Thomas Jefferson Papers

Notes on the Giles Resolutions, 2 March 1793

Notes on the Giles Resolutions

Mar. 2. 1793. See the papers of this date, Mr. Giles’s resolutions. He and one or two others were sanguine enough to believe that the palpableness of these resolutions rendered it impossible the house could reject them. Those who knew the composition of the house 1. of bank directors. 2. holders of bank stock. 3. stock jobbers. 4 blind devotees. 5 ignorant persons who did not comprehend them. 6. lazy and1 good humored persons, who comprehended and acknoleged them, yet were too lazy to examine, or2 unwilling to pronounce censure. The persons who knew these characters foresaw that the 3. first descriptions3 making ⅓ of the house, the 3. latter would make ½ of the residue, and of course that they would be rejected by a majority of 2. to 1. but they thought that even this rejection would do good, by shewing the public the desperate and abandoned dispositions with which their affairs were entrusted. The resolutions were proposed, and nothing spared to present them in the fullness of demonstration. There were not more than 3. or 4.4 who voted otherwise than had been expected.
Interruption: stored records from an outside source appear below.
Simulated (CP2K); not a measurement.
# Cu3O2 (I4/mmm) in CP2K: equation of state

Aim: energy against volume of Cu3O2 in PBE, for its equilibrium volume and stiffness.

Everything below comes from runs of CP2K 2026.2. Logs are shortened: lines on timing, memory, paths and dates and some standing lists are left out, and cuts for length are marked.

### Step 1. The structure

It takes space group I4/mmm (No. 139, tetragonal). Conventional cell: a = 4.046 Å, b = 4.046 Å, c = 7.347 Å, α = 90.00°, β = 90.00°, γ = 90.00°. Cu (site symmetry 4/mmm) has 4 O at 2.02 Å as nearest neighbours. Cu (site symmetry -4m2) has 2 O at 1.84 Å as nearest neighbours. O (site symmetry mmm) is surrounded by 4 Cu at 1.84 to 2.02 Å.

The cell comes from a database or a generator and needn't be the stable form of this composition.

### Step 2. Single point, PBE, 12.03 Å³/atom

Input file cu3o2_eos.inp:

It is known that Murray of Maryld. deals in paper.5

MS (DLC); entirely in TJ’s hand; written with “Anas” entries for 23 and 25 Mch. 1793 on the other side of a sheet bearing “Anas” entries for 30 and 31 Mch. 1793. Recorded in SJPL under 2 Mch. 1793, where it is listed between entries of 25 and 30 Mch. 1793 as “Notes on Giles’s resolns concerng. [T]reasury.” Included in the “Anas.” The line TJ drew underneath the first section raises the possibility that the sentence he wrote about Congressman William Vans Murray and the sentence he later canceled (see note 5 below) were added at a later date. In any event, the shade of ink in both sections is similar and suggests that TJ set them both down sometime between 2 and 23 Mch. 1793, when he compiled a list of stockholders in Congress. The canceled sentence very likely relates to revisions TJ made to that list.

1Preceding two words interlined.

2Preceding five words interlined.

3TJ here canceled “taking.”

4TJ here canceled “votes.”

5At this point, possibly at a later date, TJ canceled a sentence so heavily as to render it illegible.